I am wanting to show existence of solutions to
$$u_t +L(u) = f \;\;\text{on}\;\; \Omega$$
with initial condition $u|_{t=0} = u_0$ and Neumann boundary condition $\nabla u\cdot \nu = 0$ on ${\partial\Omega}$.
How do I do this with the Galerkin method? My problem is with the boundary condition. Recall that the Galerkin method requires a triple $V \subset H$ with continuous dense inclusion. In this case,
$$V = \{u \in H^1 : \nabla u \cdot \nu = 0 \;\;\text{on}\;\; \partial\Omega\}$$
and $H = L^2$. But showing $V$ is dense in $H$ is a problem.
So I guess this is not how we do it. How else can I tackle this problem without putting the BC in the Hilbert space?
Thanks
Best Answer
Let us assume the equation is second order parabolic and $L = -\Delta$ for a moment. Multiplying an arbitrary test function $v\in H^1(\Omega)$, the integration by parts of $\displaystyle -\int_{\Omega} \Delta u v\, dx$ reads: $$ -\int_{\Omega} \Delta u v\, dx = \int_{\Omega} \nabla u \cdot \nabla v\, dx - \int_{\partial \Omega} (\nabla u \cdot \nu) v\, dS $$ Notice that the integration on boundary does not appear in the Galerkin weak formulation: $$ \int_{\Omega} u_t v\, dx + \int_{\Omega} \nabla u \cdot \nabla v\, dx = \int_{\Omega} f v\, dx \tag{1} $$ i.e., for any test function the boundary integral simply vanishes. For we didn't impose any boundary conditions on the test function $v$, $\nabla u \cdot \nu$ must vanish a.e. on the boundary. If it were not the case, we could always find a $v$ such that (1) does not hold.

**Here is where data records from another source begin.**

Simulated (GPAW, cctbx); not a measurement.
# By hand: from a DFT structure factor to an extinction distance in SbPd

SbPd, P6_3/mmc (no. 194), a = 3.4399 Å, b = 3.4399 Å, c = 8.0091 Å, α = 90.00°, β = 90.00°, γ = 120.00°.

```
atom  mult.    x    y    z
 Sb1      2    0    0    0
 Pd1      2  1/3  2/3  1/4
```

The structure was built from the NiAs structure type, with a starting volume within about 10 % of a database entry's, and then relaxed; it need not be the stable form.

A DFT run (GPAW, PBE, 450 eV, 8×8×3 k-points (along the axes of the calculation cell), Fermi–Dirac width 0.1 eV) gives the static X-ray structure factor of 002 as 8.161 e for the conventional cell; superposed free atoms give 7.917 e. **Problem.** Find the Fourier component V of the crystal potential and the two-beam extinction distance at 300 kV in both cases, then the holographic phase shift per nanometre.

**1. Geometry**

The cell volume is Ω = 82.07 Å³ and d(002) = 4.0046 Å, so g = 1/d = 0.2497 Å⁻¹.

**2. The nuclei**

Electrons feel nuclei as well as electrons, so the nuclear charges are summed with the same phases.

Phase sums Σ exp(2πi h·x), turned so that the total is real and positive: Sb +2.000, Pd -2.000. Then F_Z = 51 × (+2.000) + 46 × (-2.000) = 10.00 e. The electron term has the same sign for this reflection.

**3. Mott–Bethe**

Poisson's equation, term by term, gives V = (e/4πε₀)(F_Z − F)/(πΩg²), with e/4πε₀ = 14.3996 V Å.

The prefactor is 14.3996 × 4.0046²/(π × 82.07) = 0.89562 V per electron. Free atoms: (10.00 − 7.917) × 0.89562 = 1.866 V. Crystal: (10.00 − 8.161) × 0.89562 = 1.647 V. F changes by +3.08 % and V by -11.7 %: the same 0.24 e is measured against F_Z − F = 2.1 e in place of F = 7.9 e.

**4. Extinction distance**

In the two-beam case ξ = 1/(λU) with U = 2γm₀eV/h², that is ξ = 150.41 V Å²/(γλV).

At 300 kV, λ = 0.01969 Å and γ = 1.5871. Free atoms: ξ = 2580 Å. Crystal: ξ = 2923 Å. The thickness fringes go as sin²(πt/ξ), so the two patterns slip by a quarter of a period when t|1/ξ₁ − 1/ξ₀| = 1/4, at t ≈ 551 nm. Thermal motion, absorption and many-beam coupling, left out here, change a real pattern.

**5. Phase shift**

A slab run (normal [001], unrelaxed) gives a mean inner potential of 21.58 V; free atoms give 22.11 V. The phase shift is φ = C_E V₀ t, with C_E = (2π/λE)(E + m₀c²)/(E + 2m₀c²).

EDIT: Now suppose we solved (1) for all $v\in H^1$, the question is why $\nabla u \cdot \nu$ vanishes on boundary. If we assume $u\in H^2$ and perform integration by parts on the $\displaystyle\int_{\Omega} \nabla u \cdot \nabla v\, dx$ backwards we have $$ \int_{\Omega} u_t v\, dx - \int_{\Omega} \Delta u \, v\, dx + \int_{\partial \Omega} (\nabla u \cdot \nu) v\, dS= \int_{\Omega} f v\, dx \tag{2} $$ Since $v$ is an arbitrary test function in $H^1$ (here is the trick, we just manipulating $v$ to get the results we want), we could let $v=0$ on $\partial\Omega$, then the boundary integral vanishes, and $$ \int_{\Omega} (u_t- \Delta u)v\, dx= \int_{\Omega} f v\, dx $$ holds for any $v\in H^1_0$. We could argue in $\Omega$: $u_t- \Delta u = f$. Now back to (2) we have $\displaystyle \int_{\partial \Omega} (\nabla u \cdot \nu) v\, dS = 0$ for any $v\in H^1$ when $v$ is not zero on boundary. Hence $\nabla u \cdot \nu = 0$.